Saturday, November 22, 2025

POTATOES, TULIPS, BERRIES, AND BIRDS

 

 

 

This is the time of the year when farmers on the mainland in the rich Skagit Valley, donate hundreds of pounds of potatoes to us for the winter.  We have been known still be enjoying them on the 4th of July, which amazes our friends. We also receive beets and brussell  sprouts, which are still on their long stocks.

 "Skagit" can refer to the Skagit Native American tribe, a dialect of the Lushootseed language, or a geographic location like the Skagit River and Skagit County in Washington. In the Lushootseed language, the word originally meant "to hide away" or "place of refuge" and was applied to the people who lived in the area, specifically the Lower Skagit people on Whidbey Island, south of us. 

 This ultra-fertile valley is nestled under the Cascade mountain range, with farmers producing about $300 million worth of crops, livestock and dairy products on approximately 90,000 acres of land. 

The Skagit River valley is blessed with some of the most productive agricultural soil in the world. The valley's fertile soil has been rated in the top 2% of soils in the world, making the Skagit Valley one of the most important and productive agricultural regions in the world. 

Thousands of years of flooding on the Skagit River deposited a rich layer of topsoil in the Skagit Valley. European immigrants flocked here starting in the 1860s and built houses in the flats, along with an elaborate network of earthen dikes to capture land from the saltwater delta and prevent the rivers from flooding the land. 

Over 90 different crops are grown in the county. Blueberries, raspberries, strawberries, tulips, daffodils, pickling cucumbers, specialty potatoes, Jonagold apples and vegetable seed are some of the more important crops in this maritime valley. This summer one farmer brought us 30 flats of berries - to be frozen for winter- after we ate to satiety!

More tulip, iris and daffodil bulbs are produced here than in any other county in the U.S. And our friend at Roozengarden is the largest.  At Easter and Christmas (and special times in between) our chapel if filled with his flowers.

Ninety-five percent of the red potatoes grown in the state of Washington are from Skagit County.
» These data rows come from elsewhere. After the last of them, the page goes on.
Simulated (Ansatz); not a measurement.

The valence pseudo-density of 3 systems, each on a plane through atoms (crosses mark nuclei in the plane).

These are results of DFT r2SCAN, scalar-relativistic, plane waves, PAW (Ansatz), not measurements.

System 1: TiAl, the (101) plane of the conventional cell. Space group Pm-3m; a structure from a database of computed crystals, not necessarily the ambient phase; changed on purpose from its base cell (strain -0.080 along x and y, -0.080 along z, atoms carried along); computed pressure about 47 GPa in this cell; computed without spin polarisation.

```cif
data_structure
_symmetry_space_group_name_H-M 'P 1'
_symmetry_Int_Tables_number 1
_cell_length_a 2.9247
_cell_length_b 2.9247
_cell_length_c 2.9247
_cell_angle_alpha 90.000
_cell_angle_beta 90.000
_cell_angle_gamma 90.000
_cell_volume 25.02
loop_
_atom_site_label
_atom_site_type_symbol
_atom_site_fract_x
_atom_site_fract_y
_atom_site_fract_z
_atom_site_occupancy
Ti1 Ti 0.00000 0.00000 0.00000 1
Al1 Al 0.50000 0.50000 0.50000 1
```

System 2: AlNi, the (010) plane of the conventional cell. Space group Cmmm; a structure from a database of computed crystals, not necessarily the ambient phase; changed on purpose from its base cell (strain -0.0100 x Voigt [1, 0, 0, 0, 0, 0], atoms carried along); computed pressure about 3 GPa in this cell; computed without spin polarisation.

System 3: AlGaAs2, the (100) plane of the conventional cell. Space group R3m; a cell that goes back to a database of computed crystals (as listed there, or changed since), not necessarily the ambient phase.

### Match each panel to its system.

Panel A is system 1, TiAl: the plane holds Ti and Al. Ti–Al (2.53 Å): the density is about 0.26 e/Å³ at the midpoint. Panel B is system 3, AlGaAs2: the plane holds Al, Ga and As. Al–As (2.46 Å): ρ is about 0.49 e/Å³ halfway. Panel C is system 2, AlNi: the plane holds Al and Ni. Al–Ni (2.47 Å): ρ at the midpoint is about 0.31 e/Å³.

In addition to food and fiber products, agriculture in this region provides habitat for thousands of swans, snow geese and dabbling ducks.  I remember the first time I saw the snow geese in a field. It was January and as we drove by I swore it had snowed. As we got closer and closer to the site I could see the wings flapping.  A magical sight, and people come from all over the world to see this wonderous bird, along with swans which feed amidst the geese.The Skagit Delta supports 70 percent of Puget Sound’s shorebirds during migration, the farmland being the reason why the Skagit Delta is one of the most important waterfowl wintering areas in the Pacific Northwest, supporting over 90 percent of the waterfowl wintering in western Washington.

The ongoing presence and preservation of farmland in the Skagit Valley supports one of the nation’s last strongholds containing all five species of salmon. The largest chum and pink salmon populations in the entire lower 48, as well as the most abundant population of wild Chinook salmon in Puget Sound are found in these rivers.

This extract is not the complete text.